Written by Ramón Saquete
Table of contents
- 1 What is HTTPS?
- 2 Why you should use it on your website
- 3 Why you should not use it on your website
- 4 How does encryption work?
- 5 What type of SSL certificate should you choose?
- 6 In terms of SEO, what should you keep in mind to avoid losing traffic in a migration?
- 7 What should a system administrator keep in mind to avoid losing traffic when moving to https?
- 8 Can I use HTTP2 and HTTPS at the same time?

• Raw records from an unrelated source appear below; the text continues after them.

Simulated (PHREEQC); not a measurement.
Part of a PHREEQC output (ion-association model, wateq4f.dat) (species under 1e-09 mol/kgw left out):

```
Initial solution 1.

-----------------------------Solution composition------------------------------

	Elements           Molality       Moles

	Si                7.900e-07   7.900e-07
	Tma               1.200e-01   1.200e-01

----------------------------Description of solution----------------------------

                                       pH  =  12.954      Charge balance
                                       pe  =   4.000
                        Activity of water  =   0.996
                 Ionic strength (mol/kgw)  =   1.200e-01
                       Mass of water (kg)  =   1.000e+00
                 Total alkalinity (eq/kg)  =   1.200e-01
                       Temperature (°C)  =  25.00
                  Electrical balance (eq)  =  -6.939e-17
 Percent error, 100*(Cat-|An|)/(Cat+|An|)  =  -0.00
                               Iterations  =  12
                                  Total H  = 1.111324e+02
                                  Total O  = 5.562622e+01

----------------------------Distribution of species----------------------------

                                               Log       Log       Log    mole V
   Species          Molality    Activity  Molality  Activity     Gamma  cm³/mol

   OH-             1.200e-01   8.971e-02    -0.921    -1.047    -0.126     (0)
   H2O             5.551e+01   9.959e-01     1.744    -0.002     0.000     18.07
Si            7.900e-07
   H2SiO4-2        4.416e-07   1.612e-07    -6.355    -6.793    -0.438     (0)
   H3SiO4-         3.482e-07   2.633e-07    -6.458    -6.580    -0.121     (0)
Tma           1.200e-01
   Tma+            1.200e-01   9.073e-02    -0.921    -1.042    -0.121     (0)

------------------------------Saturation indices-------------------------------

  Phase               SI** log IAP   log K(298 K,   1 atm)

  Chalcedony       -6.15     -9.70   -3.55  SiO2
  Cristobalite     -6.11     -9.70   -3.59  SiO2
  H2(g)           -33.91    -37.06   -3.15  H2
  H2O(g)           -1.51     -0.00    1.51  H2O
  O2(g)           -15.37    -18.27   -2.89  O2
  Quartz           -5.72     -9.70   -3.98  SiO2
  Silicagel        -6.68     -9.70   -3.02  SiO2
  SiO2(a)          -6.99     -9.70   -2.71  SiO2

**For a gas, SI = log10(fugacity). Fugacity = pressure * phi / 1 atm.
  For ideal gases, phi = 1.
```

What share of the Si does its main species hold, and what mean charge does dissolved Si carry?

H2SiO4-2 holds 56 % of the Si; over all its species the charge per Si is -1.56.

- 9 Is HTTPS really secure?
- 10 Additional references
Since Google announced in 2014 that use of HTTPS was going to favour SEO, many websites have started implementing it. Do you know what Hypertext Transfer Protocol Secure really is? Is it really secure for you and your visitors? Have you ever sat down to think whether your website needs it? Do you know where to get it? And, most importantly, do you know how to move your site to HTTPS so that your SEO suffers as little as possible as a result? You will find the answer to all these questions (and many others) if you keep reading this post.
What is HTTPS?
Imagine that there are five people who intervene in the process of sending a letter: the first one writes the content of the letter, and a series of additional data in the header related to this content, such as its size, date, language, etc. We are going to give this person a somewhat “strange” name of Issuing HTTP.
Issuing HTTP passes on this letter to a second person (Issuing SSL or Issuing TLS), who encrypts this content, replacing some letters by others.
Immediately after, SSL or TLS passes on the letter to a third person (Issuing TCP), who, amongst other things, breaks the letter into several pieces and assigns each piece a number, because the postman doesn’t like to carry mail that is too big in size.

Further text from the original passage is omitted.